Jesse Ryder has been commended for his conduct. Photo / Ross Setford
Jesse Ryder has been commended for his conduct. Photo / Ross Setford

Jesse Ryder's psychologist Karen Nimmo claims her cricketing client's conduct was "exemplary during trying circumstances" playing for the Pune Warriors in the Indian Premier League.

Nimmo attended the tournament for two weeks - as did Ryder's manager Aaron Klee - to provide support for the 27-year-old who has made several well-documented indiscretions involving alcohol since becoming a professional cricketer. He will be left off the New Zealand Cricket contract list due for release in July while he sorts out those difficulties.

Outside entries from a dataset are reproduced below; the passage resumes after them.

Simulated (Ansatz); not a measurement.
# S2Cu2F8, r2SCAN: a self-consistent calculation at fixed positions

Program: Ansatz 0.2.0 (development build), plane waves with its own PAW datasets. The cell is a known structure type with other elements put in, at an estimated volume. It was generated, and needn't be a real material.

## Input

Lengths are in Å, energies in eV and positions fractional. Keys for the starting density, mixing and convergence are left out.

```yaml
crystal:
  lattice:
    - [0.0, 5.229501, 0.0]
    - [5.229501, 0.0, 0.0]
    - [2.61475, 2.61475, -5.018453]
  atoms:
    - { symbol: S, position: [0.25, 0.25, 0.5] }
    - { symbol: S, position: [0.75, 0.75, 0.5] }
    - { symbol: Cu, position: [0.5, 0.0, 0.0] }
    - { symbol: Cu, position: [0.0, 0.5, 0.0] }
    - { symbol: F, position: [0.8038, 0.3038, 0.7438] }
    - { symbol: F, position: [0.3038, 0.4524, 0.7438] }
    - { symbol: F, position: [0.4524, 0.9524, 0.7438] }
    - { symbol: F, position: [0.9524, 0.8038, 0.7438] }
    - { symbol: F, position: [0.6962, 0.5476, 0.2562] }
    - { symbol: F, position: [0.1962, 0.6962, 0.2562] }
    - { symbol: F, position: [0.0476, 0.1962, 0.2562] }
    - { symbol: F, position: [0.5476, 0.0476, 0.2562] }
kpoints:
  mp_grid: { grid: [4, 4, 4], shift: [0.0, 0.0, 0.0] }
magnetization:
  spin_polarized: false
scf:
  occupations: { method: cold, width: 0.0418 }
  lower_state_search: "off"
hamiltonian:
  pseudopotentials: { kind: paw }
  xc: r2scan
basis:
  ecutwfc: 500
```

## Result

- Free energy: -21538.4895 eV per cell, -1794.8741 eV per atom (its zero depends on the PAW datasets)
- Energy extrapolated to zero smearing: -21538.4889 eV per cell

Twenty cricketers among the 92 on domestic or international contracts are understood to have sought, or are seeking, psychological support. Nimmo told the New Zealand Herald in March that serious psychological problems in sport are an untapped well which have virtually become a full-time job in the past five years.

Nimmo says the IPL is full of temptation: "It is a party environment but we achieved what we wanted.

I'm proud of his [Jesse's] efforts. We had a plan in place and we stuck to it."

Nimmo did not stay with Ryder the entire time, preferring to base herself in Mumbai and the Warriors' home city of Pune. She wanted to work as someone who could advise when needed rather than cloister him. "Jesse is still allowed to do anything he wants to maintain his independence. He coped well as a person, gradually taking more responsibility. He's grown up a bit."

Nimmo invoked client confidentiality when questioned whether Ryder consumed any alcohol at the tournament but reiterated Ryder was "well supported".

Ryder was one of the better New Zealand performers on the field. He batted through the innings for the first time in his T20 career to help Pune beat eventual finalists Chennai with 73 not out off 56 balls. The Warriors exited early but Ryder still averaged 25.6 at a strike rate of 121 in 11 games.

Nimmo says it would be hard for players not to be affected by the extent of public adulation: "The IPL can tend to be a party game. The atmosphere is festive and people love it. Cricket is a type of religion in India.

"The IPL is an eye-opener on a different sporting scale to anything I've seen before. There is a fair bit of drum-beating and the red carpet is rolled out regularly for the players. They are mobbed, touched and photographed at every turn. They mingle with billionaires and stay in palatial hotels.

"That is not normal for young men. It must be hard to keep your head. Jesse is a modest guy in that way. He just wanted to avoid all that hype."